The recent rise in commodity prices has generated an increasing focus on drilling rig availability around the world and the reactivation of stacked rigs.
However, rig reactivation is not a straightforward process. An ill-informed decision has the potential to cost millions of dollars in nonproductive time (NPT) if the rig reaches its location and does not operate as designed or anticipated. It is therefore essential to mitigate such risks during the rig-tendering phase.
Rig management system
An example of this development has been the establishment of a software system by Aberdeen Drilling Consultants (ADC). The Technical Rig Audit Management System aligns the benefits of digitalization with the inspection and analysis of several hundred rigs of varying designs and specifications including land rigs, jackups, semisubmersibles and drillships.
The system captures and analyzes the findings from every rig inspection ADC has carried out over the past 10 years. Studying such data allows the targeting of known areas of risk through the undertaking of trend analysis using information such as the background of the drilling contractor, rig type, design or age, operational status, maintenance history, and equipment and systems assessment.
As an example, if a rig is stacked for a period of time in a sunny, hot and dry climate, it often can experience heat and ultraviolet degradation of perishable compounds such as rubber and elastom er components. A drillship, which was stacked in such conditions until earlier this year, was found to have similar challenges in advance of planned reactivation and deployment offshore Ghana. ADC was commissioned to ensure all drilling equipment and systems were inspected and operational during reactivation, and the vessel is currently drilling more than 97% uptime—a significant achievement following recent stacking.
Furthermore, during multiple rig selection surveys, rather than reports on individual inspection and assessment aspects being conducted and collated manually, digitalization of the process can provide the operator with a relatively quick, holistic and comparative analysis of the rigs, underpinned by the potential technical and/or financial risk of each option.
Risks to be considered during a rig inspection include rig capability requirements, client-specific requirements, management systems and operational status, equipment, third-party equipment, and modifications.
Upon completion of each rig visit, a report on the suitability of the specific rig for the planned operations is undertaken, before then comparing all rig options on suitability and potential risk based on the inspection’s findings.
Deploying a digital system that operates in accordance with ISO19011 offers a global standard for reporting based on classic audit procedures, with the ability to incorporate company-specific standards. An effective system also should provide a streamlined reporting environment for the completion of all workscope- related tasks, the collection of data and the delivery of interactive visual reports.
Web enablement can provide online access to an ongoing project, allowing the operator to be “present” at the inspection or audit from anywhere in the world. The system also should have the capability to deliver a fleetwide or individual rig audit management system, sharing improvement opportunities and tracking the closeout of corrective actions as they happen.
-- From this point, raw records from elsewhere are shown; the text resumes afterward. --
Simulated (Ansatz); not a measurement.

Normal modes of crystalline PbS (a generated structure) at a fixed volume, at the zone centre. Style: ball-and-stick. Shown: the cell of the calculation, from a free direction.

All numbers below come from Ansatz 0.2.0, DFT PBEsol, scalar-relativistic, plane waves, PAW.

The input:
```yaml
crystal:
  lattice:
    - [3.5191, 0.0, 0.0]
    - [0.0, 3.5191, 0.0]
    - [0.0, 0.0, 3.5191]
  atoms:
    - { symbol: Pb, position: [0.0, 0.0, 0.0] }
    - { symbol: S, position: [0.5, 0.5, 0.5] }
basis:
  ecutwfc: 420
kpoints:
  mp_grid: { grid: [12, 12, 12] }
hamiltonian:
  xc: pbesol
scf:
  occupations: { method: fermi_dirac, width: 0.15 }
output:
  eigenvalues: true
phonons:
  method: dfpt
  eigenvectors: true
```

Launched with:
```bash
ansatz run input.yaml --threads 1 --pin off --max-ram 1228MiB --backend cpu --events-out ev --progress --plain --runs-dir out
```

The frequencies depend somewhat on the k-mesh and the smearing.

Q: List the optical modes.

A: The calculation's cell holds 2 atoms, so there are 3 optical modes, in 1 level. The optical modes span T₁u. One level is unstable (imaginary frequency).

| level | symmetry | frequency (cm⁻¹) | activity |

With a thorough overview of the rig, the operator is able to identify the potential for equipment or systems failure and establish an accurate assessment of spares requirements, thereby avoiding over or under conservatism in spares purchases.
In addition, as the industry comes to terms with the challenges of cybersecurity—a particular issue for mid-generation rigs with potentially outdated software systems, which have been stacked for a couple of years—a system that can identify risk areas and suggest mitigating tactics has significant advantages.
Benefits of digitalization
On a recent BOP end-of-well inspection, the condition and functional operation of the BOP ROV intervention system were inspected and witnessed as well as a third party’s ROV pumping skid equipment. The ROV intervention Type C stab may have fitted the Type A receptacle; however, the porting of the receptacle and the ½-in. hosing fitted to the BOP would have restricted the flow of fluid from the stab, preventing the intervention skid operating the critical BOP functions as designed and in compliance with American Petroleum Institute Standard 53 (API S53) maximum ram closure timings.
The timings for the operation of critical functions would not have complied with API S53 and could have delayed the shut-in of a well if operated in a real-time well control situation.
This was reported using the digital software system and communicated to the client. It identified that the same issue could be present onboard three more of the rigs currently on contract—all constructed in the same shipyard. Preventative action was then taken to minimize the risk to ongoing operations.
It is now possible to apply this known nonconformance to rigs and BOPs of the same rig type to predict and address the issue before the rig goes on contract. Using this example, considering daily operating costs of the sixth-generation drillship this related to, a conservative estimate of the cost to rectify this problem if the rig had been on contract would be approximately $4.5 million in NPT.
Across the industry, the advantages and benefits that the correct use of enhanced digitalization deployment can bring in reducing risks, operational challenges and time intensive manual processes are becoming clearer. This also extends to the inspection and auditing of stacked rigs and those being considered for reactivation.
Continuous learning from previous campaigns and ongoing improvement opportunities to enhance the digitalization process mean that operators can interrogate rig data from the past to make informed decisions and shape the campaigns of the future.